Fed-Listing: Federated Label Distribution Inference in Graph Neural Networks
This work addresses a privacy threat for users in federated graph learning settings, where label distribution inference was previously underexplored, but it is incremental as it extends gradient-based attacks to graph-specific contexts.
The paper tackles the problem of label distribution inference in Federated Graph Neural Networks (FedGNNs), where shared gradients can leak sensitive information, and introduces Fed-Listing, a gradient-based attack that infers private label statistics from final-layer gradients without raw data access. The result shows that Fed-Listing significantly outperforms existing baselines on four benchmark datasets and three GNN architectures, even under non-i.i.d. scenarios, and remains effective against defense mechanisms unless model utility is severely degraded.
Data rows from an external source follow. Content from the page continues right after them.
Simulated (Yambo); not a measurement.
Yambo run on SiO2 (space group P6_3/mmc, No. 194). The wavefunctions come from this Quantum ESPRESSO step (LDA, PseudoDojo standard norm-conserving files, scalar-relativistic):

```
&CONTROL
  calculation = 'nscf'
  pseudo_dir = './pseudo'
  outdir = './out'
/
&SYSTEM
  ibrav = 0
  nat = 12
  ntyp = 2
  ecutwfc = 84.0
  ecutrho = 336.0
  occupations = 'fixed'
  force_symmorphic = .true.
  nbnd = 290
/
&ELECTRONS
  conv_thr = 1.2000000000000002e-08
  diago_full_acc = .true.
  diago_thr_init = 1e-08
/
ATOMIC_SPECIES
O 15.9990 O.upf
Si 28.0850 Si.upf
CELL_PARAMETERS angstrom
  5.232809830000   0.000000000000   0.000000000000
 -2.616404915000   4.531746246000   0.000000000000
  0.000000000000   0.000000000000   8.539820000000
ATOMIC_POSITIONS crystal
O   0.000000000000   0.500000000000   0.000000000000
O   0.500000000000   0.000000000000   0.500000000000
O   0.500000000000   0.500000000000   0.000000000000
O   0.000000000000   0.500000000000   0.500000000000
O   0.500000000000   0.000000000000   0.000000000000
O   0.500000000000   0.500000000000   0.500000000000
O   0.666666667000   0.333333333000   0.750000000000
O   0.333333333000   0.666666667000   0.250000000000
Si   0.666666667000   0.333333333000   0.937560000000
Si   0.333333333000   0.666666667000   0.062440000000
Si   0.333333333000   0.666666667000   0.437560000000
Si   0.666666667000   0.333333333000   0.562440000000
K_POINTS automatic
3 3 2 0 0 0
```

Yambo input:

Graph Neural Networks (GNNs) have been intensively studied for their expressive representation and learning performance on graph-structured data, enabling effective modeling of complex relational dependencies among nodes and edges in various domains. However, the standalone GNNs can unleash threat surfaces and privacy implications, as some sensitive graph-structured data is collected and processed in a centralized setting. To solve this issue, Federated Graph Neural Networks (FedGNNs) are proposed to facilitate collaborative learning over decentralized local graph data, aiming to preserve user privacy. Yet, emerging research indicates that even in these settings, shared model updates, particularly gradients, can unintentionally leak sensitive information of local users. Numerous privacy inference attacks have been explored in traditional federated learning and extended to graph settings, but the problem of label distribution inference in FedGNNs remains largely underexplored. In this work, we introduce Fed-Listing (Federated Label Distribution Inference in GNNs), a novel gradient-based attack designed to infer the private label statistics of target clients in FedGNNs without access to raw data or node features. Fed-Listing only leverages the final-layer gradients exchanged during training to uncover statistical patterns that reveal class proportions in a stealthy manner. An auxiliary shadow dataset is used to generate diverse label partitioning strategies, simulating various client distributions, on which the attack model is obtained. Extensive experiments on four benchmark datasets and three GNN architectures show that Fed-Listing significantly outperforms existing baselines, including random guessing and Decaf, even under challenging non-i.i.d. scenarios. Moreover, applying defense mechanisms can barely reduce our attack performance, unless the model's utility is severely degraded.